During the early voting period just completed, the city of Houston offered free flu shots to people at selected locations. This was challenged by the Harris County Republican Party, which claimed through their chairman Jared Woodfill that it was a "scheme" to get Democrats to the polls. Mayor Bill White promptly ceased the program.
One of our vile local conservative blogs -- this is the only hint I'm giving -- quoted Jesus out of context from Matthew 26:11: "the poor be with ye always".
This rankles me on several levels:
1. I could simply note that the Harris County branch of US Hezbollah, also known as the Republican Party, is as sorry as Satan regarding this matter and leave it at that, but I won't.
2. Bill White is a bigger coward than John Kerry for rolling over on this. I hereby declare my support for whomever happens to be White's Democratic primary opponent when he runs for higher office.

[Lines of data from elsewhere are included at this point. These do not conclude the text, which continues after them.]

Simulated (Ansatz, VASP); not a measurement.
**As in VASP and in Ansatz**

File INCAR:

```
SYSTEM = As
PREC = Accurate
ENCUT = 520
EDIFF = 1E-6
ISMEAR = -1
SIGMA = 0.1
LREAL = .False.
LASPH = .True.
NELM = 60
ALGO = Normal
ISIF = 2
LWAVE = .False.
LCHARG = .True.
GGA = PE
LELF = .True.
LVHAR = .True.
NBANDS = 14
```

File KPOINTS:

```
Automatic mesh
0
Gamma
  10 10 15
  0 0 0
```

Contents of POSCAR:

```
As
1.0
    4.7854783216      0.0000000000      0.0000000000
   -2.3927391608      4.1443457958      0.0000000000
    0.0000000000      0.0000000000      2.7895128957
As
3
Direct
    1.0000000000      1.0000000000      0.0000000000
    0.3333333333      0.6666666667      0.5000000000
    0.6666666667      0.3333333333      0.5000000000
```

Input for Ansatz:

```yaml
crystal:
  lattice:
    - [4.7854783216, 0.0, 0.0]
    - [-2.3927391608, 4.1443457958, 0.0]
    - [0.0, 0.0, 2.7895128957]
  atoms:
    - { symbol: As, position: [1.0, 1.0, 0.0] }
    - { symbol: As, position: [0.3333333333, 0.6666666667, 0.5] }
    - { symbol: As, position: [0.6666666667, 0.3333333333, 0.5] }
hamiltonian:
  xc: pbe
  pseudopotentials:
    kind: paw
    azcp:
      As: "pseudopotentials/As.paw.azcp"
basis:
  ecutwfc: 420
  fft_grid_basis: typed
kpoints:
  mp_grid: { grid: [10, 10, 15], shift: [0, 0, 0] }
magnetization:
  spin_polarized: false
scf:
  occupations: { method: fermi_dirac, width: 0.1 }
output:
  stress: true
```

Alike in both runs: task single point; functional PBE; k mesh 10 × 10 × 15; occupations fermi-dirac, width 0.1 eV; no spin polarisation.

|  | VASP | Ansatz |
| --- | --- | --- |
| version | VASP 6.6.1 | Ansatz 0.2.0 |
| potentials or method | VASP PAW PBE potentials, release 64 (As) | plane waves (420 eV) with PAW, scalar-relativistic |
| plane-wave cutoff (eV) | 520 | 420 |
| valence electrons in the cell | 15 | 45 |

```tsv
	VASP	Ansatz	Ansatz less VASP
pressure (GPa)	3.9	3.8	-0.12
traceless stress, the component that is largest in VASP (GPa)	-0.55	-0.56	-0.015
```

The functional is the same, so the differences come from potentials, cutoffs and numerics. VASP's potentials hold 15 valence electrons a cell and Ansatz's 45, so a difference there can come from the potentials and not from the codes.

3. The biblical quotation is not only out of context but incomplete as well. Anyone with a passing familiarity with the Holy Scriptures -- that barely describes me, incidentally -- can easily figure out that Jesus wasn't contradicting his many statements about the poor being blessed, the meek inheriting the Earth, that people should not covet earthly possessions and in fact should sell them, that the moneychangers were sinful, that the wealthy have almost no chance of entering heaven, and so on. Michael Dawson does a much better job of dissembling this atrocious rationale.
As previously noted many times in this space: I don't go to church, I hardly even believe in a higher authority, but I sure know an Elmer Gantry when I hear him.
What the Harris County Republican Party managed to pull off this week is absolutely NOT what Jesus would have done. But that won't stop them from wallowing happily in the stench of their hypocrisy like pigs in shit.